National Council of Women
February 12, 1915.
My dear Miss Addams:
Your letter of February 9 is at hand and I hasten to reply. I shall be very pleased to take up correspondence with the National Councils of Women affiliated with the International Council, but it seems to me you should outline the proposal which we shall make to these people that there may be no misunderstanding.

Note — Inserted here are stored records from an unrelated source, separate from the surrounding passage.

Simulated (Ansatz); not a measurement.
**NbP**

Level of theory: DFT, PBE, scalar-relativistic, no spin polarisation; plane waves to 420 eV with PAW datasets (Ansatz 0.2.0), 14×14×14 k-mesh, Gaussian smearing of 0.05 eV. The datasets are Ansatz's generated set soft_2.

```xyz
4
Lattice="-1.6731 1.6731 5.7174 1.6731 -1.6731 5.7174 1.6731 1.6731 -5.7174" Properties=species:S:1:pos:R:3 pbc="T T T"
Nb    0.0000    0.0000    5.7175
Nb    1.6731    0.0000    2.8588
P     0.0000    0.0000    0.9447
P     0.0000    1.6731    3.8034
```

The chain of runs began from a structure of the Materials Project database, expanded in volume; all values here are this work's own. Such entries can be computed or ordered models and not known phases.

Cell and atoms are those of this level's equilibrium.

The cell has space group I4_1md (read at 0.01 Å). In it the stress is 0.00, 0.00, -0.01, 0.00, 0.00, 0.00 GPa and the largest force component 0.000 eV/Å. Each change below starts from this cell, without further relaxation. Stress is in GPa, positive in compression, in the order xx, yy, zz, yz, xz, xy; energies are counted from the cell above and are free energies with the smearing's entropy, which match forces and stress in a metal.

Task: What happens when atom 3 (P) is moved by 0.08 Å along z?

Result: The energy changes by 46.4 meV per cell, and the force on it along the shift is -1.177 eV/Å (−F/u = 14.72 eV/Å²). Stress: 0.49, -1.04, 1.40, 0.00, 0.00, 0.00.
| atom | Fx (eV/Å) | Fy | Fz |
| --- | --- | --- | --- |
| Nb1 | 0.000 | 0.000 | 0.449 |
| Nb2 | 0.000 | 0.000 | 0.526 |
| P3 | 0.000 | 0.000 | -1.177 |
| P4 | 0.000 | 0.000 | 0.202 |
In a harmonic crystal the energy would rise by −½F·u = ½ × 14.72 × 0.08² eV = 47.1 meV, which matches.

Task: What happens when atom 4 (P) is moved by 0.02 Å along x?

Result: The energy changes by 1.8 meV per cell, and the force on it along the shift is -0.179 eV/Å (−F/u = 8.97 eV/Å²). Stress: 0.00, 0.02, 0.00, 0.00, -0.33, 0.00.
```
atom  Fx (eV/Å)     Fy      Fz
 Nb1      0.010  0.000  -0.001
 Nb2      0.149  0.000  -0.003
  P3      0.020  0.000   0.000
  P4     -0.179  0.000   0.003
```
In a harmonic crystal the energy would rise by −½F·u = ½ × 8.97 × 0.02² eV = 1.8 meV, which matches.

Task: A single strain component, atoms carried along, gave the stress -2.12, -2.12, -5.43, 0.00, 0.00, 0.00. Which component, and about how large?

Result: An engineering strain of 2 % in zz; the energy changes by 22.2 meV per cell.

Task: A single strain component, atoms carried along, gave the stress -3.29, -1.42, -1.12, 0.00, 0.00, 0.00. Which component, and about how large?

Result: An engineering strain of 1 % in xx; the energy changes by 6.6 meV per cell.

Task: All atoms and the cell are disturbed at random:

I enclose a letter which has just come to me from Miss Janes, organizing secretary for the Council of Great Britain. Also find one from Mrs. Cummings, of Toronto. You can see that she resents the thought that an Austrian had a part in the Peace Party. I replied immediately and told her that the only foreigner we had any difficulty in eliminating was Mrs. [Pethick]-Lawrence, but I also told her that we gave Mrs. [Pethick]-Lawrence the credit she deserves for having aroused the interest of people. I am glad the request came [page 2] from an English woman rather than from one of the other nations in regard to this matter. I think there has been such a feeling against Dr. Schwimmer on both sides. A good many Germans think she leans too much to the allies and is not pro Austrian sufficiently; on the other hand we have the expressed opinion of many persons interested in organized effort that she was too much Austrian in her feelings. But a similar thing might be said of Mrs. [Pethick]-Lawrence.